Several weeks ago, Tesla said it was seeing strong demand for the Model S and Model X. In its S.E.C. filing, the company said first-quarter orders for the two vehicles were at a record and reiterated that “demand remains strong.”

A sustained slump in Model S and Model X sales could complicate Tesla’s efforts trim the losses it has been reporting quarter after quarter.

Even more important to the company’s stability is the increased production of the Model 3. Mr. Musk once envisioned producing as many as 500,000 cars this year, but production glitches and other delays have slowed Model 3 output to a crawl. In the fourth quarter, Tesla built just 2,425 Model 3s.
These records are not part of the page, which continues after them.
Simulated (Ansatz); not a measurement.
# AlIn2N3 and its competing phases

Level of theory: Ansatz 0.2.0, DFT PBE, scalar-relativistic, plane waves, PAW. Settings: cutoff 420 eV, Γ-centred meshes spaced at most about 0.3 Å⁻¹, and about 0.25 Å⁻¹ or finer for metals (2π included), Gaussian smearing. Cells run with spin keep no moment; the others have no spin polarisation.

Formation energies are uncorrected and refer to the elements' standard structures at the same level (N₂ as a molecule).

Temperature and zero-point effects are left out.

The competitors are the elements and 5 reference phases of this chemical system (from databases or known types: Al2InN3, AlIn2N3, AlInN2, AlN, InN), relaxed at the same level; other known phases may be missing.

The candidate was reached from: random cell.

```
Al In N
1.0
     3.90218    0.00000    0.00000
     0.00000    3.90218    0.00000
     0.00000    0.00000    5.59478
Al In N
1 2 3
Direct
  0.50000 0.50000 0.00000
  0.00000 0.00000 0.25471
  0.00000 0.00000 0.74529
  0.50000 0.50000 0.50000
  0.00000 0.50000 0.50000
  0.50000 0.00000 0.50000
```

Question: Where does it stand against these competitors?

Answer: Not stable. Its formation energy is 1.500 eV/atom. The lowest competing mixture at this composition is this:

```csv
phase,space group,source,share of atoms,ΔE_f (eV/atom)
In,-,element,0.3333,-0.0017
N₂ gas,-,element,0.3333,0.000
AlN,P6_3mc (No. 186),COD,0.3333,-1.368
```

Tesla sought on Tuesday to allay concerns raised by some analysts that its production troubles could create a cash squeeze. It forecast that Model 3 output would reach 5,000 cars a week in “about three months” and that in the third quarter it would achieve “the long-sought ideal combination of high volume, good gross margin and strong positive operating cash flow.”

“As a result, Tesla does not require an equity or debt raise this year, apart from standard credit lines,” the company’s filing said.

On Monday, Mr. Musk took exception to a report by The Information, a technology news website, that he had pushed aside the company’s senior vice president of engineering, Doug Field, and taken direct charge of Model 3 production.

“Can’t believe you’re even writing about this,” Mr. Musk wrote on Twitter. “My job as CEO is to focus on what’s most critical, which is currently Model 3 production. Doug, who I regard as one of the world’s most talented engineering execs, is focused on vehicle engineering.”

After others commented on his post, Mr. Musk elaborated, saying he and Mr. Field had taken a “divide an conquer” approach that had him sleeping at the factory.

Including the Model S and the Model X, Tesla produced almost 35,000 vehicles in the first quarter, 40 percent more than the previous quarter. In the regulatory filing, the company called it “the most productive quarter in Tesla history.”

Tesla has been dogged in recent weeks by a barrage of negative news. Concern has grown over the safety of its Autopilot driver-assistance system after a fatal crash in California on March 23 that the company said occurred while Autopilot was engaged. It was at least the third fatal crash that has taken place while a driver was using Autopilot.

Tesla’s stock and bond prices have plunged amid concerns about how much cash the company is using as it struggles to speed up assembly and sales of the Model 3. With a starting price of $35,000, the car is e more affordable than Tesla’s other models and the company has been counting on a quick expansion of its Model 3 business to increase revenue.

Tesla’s shares were up 7 percent in afternoon trading on Tuesday after the company’s filing, but they have still shed 22 percent of their value in barely three weeks.